In Defense of Jaywalking
Banning the practice won't make pedestrians safer.
Looking at any number of big-city dailies over the last few weeks, one might reasonably surmise that we are in the middle of a new public-health epidemic with an old name: jaywalking.
A columnist for the San Francisco Chronicle, commenting on a report on the city's most dangerous intersections, wrote: "[I]s it any surprise that three of the top four are near Sixth and Market streets, the home of the lackadaisical jaywalker? Seriously, how often have you seen someone there walk out into traffic against the light, confidently assuming that the car will stop?" In Boston, meanwhile, the Globe sounded exasperated about how "throngs of iPod-wearing, cellphone-texting walkers blew through the red 'Don't walk' signs, barely acknowledging the flustered drivers who slammed on the brakes and banged on their dashboards in futility." In New York, the Post bemoaned "jaywalking's steep toll," calling it a "foolish practice" that "needs to stop."
These accounts—which are typically combined with grim statistics on pedestrian deaths and injuries, but no deeper analysis—could well leave casual readers with the impression that jaywalking is the single greatest risk to the urban pedestrian, that pedestrians wantonly solicit injuries and death with their depraved behavior, and that properly corralling pedestrians could solve all our traffic safety problems.
All of which is wrong. Certainly, there are egregious jaywalkers who defy logic and physics in their wayward perambulations. (Many of these are drunk people; as the National Highway Traffic Safety Administration notes, "about 25 percent of fatally injured pedestrians have a BAC greater than .20"). And, conversely, there are also careful jaywalkers, like myself, who frankly find the notion of waiting for a signal when no cars are in sight to be faintly ridiculous and anti-urban.

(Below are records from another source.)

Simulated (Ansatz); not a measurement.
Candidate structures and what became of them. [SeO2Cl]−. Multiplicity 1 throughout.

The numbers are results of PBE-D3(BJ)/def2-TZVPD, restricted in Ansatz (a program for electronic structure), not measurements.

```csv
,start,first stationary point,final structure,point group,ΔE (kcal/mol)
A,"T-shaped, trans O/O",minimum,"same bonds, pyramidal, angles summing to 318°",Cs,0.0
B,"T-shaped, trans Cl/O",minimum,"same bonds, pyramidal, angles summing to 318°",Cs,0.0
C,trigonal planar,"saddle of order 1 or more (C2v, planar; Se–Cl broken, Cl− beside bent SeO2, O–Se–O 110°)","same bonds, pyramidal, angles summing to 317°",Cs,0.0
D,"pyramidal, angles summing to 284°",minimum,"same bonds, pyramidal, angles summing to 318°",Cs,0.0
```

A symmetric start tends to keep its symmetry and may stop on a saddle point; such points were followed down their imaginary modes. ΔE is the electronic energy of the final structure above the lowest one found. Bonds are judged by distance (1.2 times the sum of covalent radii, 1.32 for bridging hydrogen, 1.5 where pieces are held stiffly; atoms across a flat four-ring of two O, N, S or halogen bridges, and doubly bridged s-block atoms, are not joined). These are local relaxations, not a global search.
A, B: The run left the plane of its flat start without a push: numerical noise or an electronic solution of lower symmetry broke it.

But the facts simply do not support the idea that jaywalking is the greatest danger pedestrians face, and that drivers should be let off the hook. In San Francisco, for example, a report by the city's Municipal Transportation Agency looking at collisions in 2007 found that cases of drivers violating the pedestrian's right of way were more common than pedestrians violating that of drivers. In New York City the Post, quoting numbers from the DoT, said 50 jaywalkers were killed annually; this is a high number to be sure, but just one-fourth the total pedestrian death toll.
And numbers are only the half of it, because they rarely do justice to the complexity of the pedestrian safety issue—often they do it an injustice. It's not uncommon to find statements such as this, from a law enforcement magazine: "A study out of Florida revealed that pedestrians are at fault 80 percent of the time." Such lines suggest the answer is simple: Let's crack down on dangerous walkers! But the truth is more complicated, and fault is a word rarely used by traffic safety professionals. Florida is, first of all, a generally terrible place to be a pedestrian: One survey of pedestrian danger found that half of the nation's 10 most dangerous places for pedestrians were in the Sunshine State. Are the people of Florida overwhelmingly predisposed to careless pedestrianism? Of course not. The real problem is that Florida doesn't offer many ways for pedestrians to safely navigate its streets. (And moreover throws a lot of dangerous drivers their way; in 2007 its alcohol-impaired fatality rate, adjusted for miles driven, was more than twice as high as the state with the lowest rate.)
Facts like these tend to trickle into, and corrupt, crash-reporting statistics. As the Surface Transportation Policy Project points out, "a cursory glance at state and national statistics reveals a substantial number of pedestrian fatalities occur outside a crosswalk. Yet a closer look at national data shows that 59 percent of pedestrian deaths for which location information was recorded happened in places where pedestrians had no convenient access to a crosswalk. While jaywalking is often cited as a cause of pedestrian accidents, less than 20 percent of fatalities occurred where a pedestrian was crossing outside an easily available crosswalk." And police, who largely tend to be in vehicles, often misinterpret such subtleties or exhibit a pronounced pro-driver bias. And so it's not uncommon to hear statements like he "came out of nowhere," when in fact the pedestrian was crossing legally. In many cases, the pedestrian is no longer around to offer a rebuttal.
Tom Vanderbilt is author of Traffic: Why We Drive the Way We Do, now available in paperback. He is contributing editor to Artforum, Print, and I.D.; contributing writer to Design Observer; and has written for many publications, including Wired, the Wilson Quarterly, the New York Times Magazine, and the London Review of Books. He blogs at howwedrive.com and lives in Brooklyn, N.Y. You can follow him on Twitter at www.twitter.com/tomvanderbilt.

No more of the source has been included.